Social Media Flash Mobs Hmmm….

Reading Clay Shirky’s Here Comes Everybody has me wondering about social media flash mobs.  He relates the term flash mob to a small group of people using a particular social media tool for a short period of time.  This is precisely my assignment.  I am to blog for a week to reach (at least) my 12 classmates.  I’m intrigued, now, by my first participation in a flash mob.

What do other social media flash mobs look like?  Evite would be one tool that focuses on a flash mob model.   Can you think of others that cater to a small group of people for a short amount of time?  I’m coming up blank at the moment.

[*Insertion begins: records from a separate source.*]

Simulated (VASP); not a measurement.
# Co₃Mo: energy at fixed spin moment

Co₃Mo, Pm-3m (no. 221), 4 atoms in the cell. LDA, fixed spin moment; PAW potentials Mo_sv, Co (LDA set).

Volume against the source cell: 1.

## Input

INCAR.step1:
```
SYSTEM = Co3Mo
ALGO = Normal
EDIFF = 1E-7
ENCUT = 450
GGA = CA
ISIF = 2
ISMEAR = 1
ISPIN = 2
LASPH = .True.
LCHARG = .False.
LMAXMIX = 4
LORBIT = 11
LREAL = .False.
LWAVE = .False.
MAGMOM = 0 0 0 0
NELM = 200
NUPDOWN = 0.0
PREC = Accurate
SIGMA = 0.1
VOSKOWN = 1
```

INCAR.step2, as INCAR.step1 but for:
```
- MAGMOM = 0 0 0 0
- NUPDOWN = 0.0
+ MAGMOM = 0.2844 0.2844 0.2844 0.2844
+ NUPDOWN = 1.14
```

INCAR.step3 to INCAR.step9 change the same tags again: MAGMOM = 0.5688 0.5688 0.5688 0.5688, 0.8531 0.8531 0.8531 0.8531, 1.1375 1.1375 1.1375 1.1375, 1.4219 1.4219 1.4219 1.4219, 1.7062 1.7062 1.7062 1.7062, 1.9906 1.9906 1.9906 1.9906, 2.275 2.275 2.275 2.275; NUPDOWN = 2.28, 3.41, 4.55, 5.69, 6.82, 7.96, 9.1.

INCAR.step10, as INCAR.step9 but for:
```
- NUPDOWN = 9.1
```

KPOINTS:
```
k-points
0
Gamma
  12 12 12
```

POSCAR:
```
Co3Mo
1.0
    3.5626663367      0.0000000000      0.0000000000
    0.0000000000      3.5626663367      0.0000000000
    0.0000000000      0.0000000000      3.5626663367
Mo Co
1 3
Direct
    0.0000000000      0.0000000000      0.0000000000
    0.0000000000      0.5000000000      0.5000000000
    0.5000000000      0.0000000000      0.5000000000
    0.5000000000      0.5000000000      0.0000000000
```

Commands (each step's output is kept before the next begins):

However, I can think of a few examples of a larger social media flash mob moving from the virtual world into the physical world.  The Texas state senator Wendy Davis’s physical flash mob of support?  Someone posted the video on YouTube, others spread the word through Facebook, Twitter, Flickr, and other media.  The resulting crowd that gathered in the rotunda was so loud the senators could hardly hear each other and the vote came too late.  (There’s more on that story today, if you’re interested.)

There were social media flash mobs during tropical storm Sandy.  Word spread through the social media and people began to share where gas stations had power, where there were places to charge phones, and where people could find shelter.

Just in these three examples I can see that social media is changing not only the way we socialize, but also the way we govern and the way we respond to emergencies.  Does the idea of online flash mobs give you an idea of how social media is changing our world?  Will you share it here?

So What’s With All the Gratuitous Gratitude?

Back in March of this year I was struck by an off hand comment a classmate made during a History of Christian Spirituality discussion.  She said that James Martin SJ tweets his daily examen.  I was fascinated by this idea.  Why would someone tweet something so private and personal as his daily examen?

If you don’t know about Twitter, here’s a description from the book Click 2 Save:  “Twitter is a micro-blogging platform, with every post limited to 140 characters, including spaces between words.  Like blog posts, tweets tell a story in real time through short bursts of commentary and information.  Likewise, the aggregation of tweets over time tells a more extended story.”

Something about the combination of the fleeting nature, the 140 character constraint, and the completely open forum of Twitter called to me spiritually.  I thought about the impact Martin would have with his huge following by showing this deeply personal piece of himself in a really tight capsule.  (Turns out he doesn’t tweet his examen right now but that is beside the point.)  What could I do with the limited exposure I have on the web to highlight the notion that God lives and moves in this world, my world?

An entire examen every day was way too much for me to tweet. Yet, I believe that God moves in my life all the time, all I have to do is slow down enough to recognize it.  In prayer, the notion of a gratitude a day began to evolve. Now the project has 4 requirements:

  • it needs to be about me personally (I can’t tell another’s story for them),
  • it needs to be on Twitter (public for anyone who wants to read it),
  • it needs to be something specific (a particular thing that was important to me on that particular day),
  • and the whole project should look like an ordinary life (because that it what it is… just my ordinary every day life).

 

This project has already given me a wonderful new way of viewing my day.  I am constantly aware of the little things that I am grateful for during my day.  I smile a bit more often now.  Yet, there is another fruit of this labor.  Somehow through this very specific, very constrained medium of Twitter, my life with God is getting recorded for others to witness.  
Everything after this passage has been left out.